The Direction of the Current Debate

Saturday, June 1, 2013

We may legitimately anticipate how the women in combat issue may eventually play out. After insisting that female soldiers must meet the same rigorous physical standards for front line combat units as do men, in time–and perhaps in not so long time–we will begin to hear that these demanding requirements are somewhat ossified and now arbitrary in our postmodern, high-tech world, or can be adjusted for gender considerations without impairing a unit’s combat effectiveness, or that female aviators or ship officers have proven that gender has become irrelevant in their own combat situations, and thus by extension, ground combat units should follow suit.

Following necessary alterations in current physical standards, Army and Marine officers will then be obliged to consider whether female participation in their particular ground combat units are proper reflections of the Pentagon’s efforts to ensure gender diversity. And there will probably then follow subtle pressures to ensure gender equality.

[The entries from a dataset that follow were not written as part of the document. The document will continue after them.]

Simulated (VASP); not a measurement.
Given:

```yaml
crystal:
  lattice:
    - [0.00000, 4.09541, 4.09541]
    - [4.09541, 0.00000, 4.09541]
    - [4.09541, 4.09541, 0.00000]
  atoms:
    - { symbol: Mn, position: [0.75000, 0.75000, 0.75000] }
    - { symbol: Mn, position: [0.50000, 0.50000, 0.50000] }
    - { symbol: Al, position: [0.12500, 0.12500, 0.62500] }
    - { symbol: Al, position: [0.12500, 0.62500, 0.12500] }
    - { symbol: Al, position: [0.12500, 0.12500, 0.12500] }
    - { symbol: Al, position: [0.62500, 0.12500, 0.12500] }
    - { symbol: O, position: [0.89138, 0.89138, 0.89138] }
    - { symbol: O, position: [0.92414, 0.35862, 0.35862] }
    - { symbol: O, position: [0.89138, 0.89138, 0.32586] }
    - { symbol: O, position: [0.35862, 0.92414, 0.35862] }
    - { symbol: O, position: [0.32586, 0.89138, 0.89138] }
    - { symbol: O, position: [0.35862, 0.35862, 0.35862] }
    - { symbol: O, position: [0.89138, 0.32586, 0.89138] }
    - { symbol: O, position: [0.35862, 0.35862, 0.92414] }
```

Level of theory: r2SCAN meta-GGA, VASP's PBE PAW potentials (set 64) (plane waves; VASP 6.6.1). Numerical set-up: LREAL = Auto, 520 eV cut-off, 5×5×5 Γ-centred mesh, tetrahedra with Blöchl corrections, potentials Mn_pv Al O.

The issue is reflective of a larger debate within American society about whether the military by its very nature is somewhat different from other civilian institutions and therefore at times exempt from their protocols, or it should conform exactly to the norms adopted by the rest of the 21st-century federal bureaucracy. Also implicit in the discussion is a certain liberal disconnect. At times, progressives distrust the supposedly militaristic and authoritarian nature of the armed forces, yet also find the Pentagon’s ability to enact liberal social policy by fiat, bypassing cumbersome congressional debate, quite attractive–whether in implementing new policies about homosexuals in the military or the current policy change about women in combat.

There is also another implicit assumption: the high-tech, professional American military is deemed so competent and superior to rivals that it has the luxury to embark on social experimentation. We supposedly enjoy such a margin of error that if we discover in time that the presence of women in wartime combat units imperils fighting efficacy, the downside will not be such to imperil the mission–or at least be countenanced by the resulting social benefits as defined by government officials and Pentagon bureaucrats.